Toyota’s ties to Kyle Larson were severed more than three years ago, but the loss of the young driver still has an impact on the manufacturer’s NASCAR strategy.
With connections to a bevy of prospects, such as Erik Jones and Christopher Bell (who won last month at Eldora Speedway in only his third Camping World Truck Series start), Toyota has placed renewed focus on plotting how to keep youth under its umbrella while climbing the NASCAR ladder.
That wasn’t the case with Larson, who signed with Chip Ganassi Racing before the 2012 season after excelling in sprint cars with Toyota funding. Within two years, Larson, 23, reached the Sprint Cup Series in a Chevrolet fielded by Ganassi.
“(Larson) was very successful in our short-track stuff, loved Toyota, won all kinds of races, but we couldn’t find a home for him, so Chip got him,” Ed Laukes, Toyota Motor Sales USA vice president for marketing, performance and guest experience, recently told NBC Sports. “That was a huge investment in him that ended up leaving.
“We’re trying to make sure that doesn’t happen in the future, so everybody is getting creative to say that if Erik Jones is this phenom that everyone thinks he is, that we try to find a home for him when it comes time for him to go to Cup.”
Jones made his Sprint Cup debut three months ago at Kansas Speedway. He said Friday at Michigan International Speedway that there are no plans for him to run any additional Cup races this season. He is ranked third in the truck standings and has two Xfinity victories. Team owner Joe Gibbs said the plan is to run Jones, 19, full time in Xfinity and part time in Cup next year.
JGR’s Sprint Cup stable is at the four-car capacity and enjoying stability with veterans Kyle Busch, Carl Edwards, Denny Hamlin and Matt Kenseth. So if Jones were ready to make the leap to NASCAR’s premier series in 2017, it might require Gibbs farming him out to a Toyota-affiliated team – which is where the manufacturer would play an important role in brokering a deal.
“We don’t own a team; that’s where it gets tricky,” said Laukes, also a member of Toyota Racing Development’s board of directors. “We don’t get a lot of young, talented drivers who have dads that are gazillionaires wiling to fund their kids. You get into Cup, that number gets big to be writing the check. We’ll do everything in our power to make sure Erik or any other young guys are set.”
Laukes said Toyota also is keeping an eye on Daniel Suarez, 23. The Monterrey, Mexico, native is ranked seventh in Xfinity standings in his rookie season with JGR.
“That’s probably the most underreported story in all of NASCAR,” Laukes said. “He’s racing tracks he’s never been on in his life, and he’s top five and leading races. It shows that if you give him good stuff on a decent track, the kid’s going to be really good. And he’s good for the sport with the Hispanic audience.
“I hope that we can find a runway for all those guys. Everyone has a lot of investment in their future. But we also are very fortunate to have the four guys at Gibbs with Matt, Carl, Kyle and Denny.”

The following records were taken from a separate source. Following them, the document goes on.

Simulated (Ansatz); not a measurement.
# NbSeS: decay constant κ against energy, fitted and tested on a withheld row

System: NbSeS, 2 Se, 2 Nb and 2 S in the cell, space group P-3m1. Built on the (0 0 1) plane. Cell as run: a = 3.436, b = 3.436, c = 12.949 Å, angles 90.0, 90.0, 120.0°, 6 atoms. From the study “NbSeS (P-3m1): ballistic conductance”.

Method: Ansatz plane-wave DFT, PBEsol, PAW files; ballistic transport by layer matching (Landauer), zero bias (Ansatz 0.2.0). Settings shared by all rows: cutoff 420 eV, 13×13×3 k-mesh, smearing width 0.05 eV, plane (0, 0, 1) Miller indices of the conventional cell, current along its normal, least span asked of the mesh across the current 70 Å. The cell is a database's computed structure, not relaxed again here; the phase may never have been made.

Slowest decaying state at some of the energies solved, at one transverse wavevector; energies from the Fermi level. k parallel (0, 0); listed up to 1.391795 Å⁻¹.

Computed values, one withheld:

Much of the blueprint could depend on what happens with Michael Waltrip Racing, whose co-owner Rob Kauffman has agreed to buy a stake in Ganassi’s team. Laukes said Toyota should have clarity within a “couple of weeks” on the future for MWR, which hasn’t committed to running a Toyota next year.
“We talked to Rob,” Laukes said. “It’s really going to fall into his court. We don’t have any firm decisions about how that whole thing is going to look. We’re waiting on him to make a final decision.”
If MWR were to leave, it seems probably Toyota Racing Development would add a team such as Furniture Row Racing (which is seeking a new manufacturer). TRD builds engines for six teams (four for JGR, two for MWR), and Laukes said the company would maintain that supply in ’16.
“Whether they go in MWR cars or into the Gibbs rotation, or another team we partner with down the road, that’s all fluid,” Laukes said. “There’s always conversations going around with (teams) having an interest (in Toyota). Every weekend my phone rings or someone stops by, and we’ve got great relationships with a lot of teams out there.”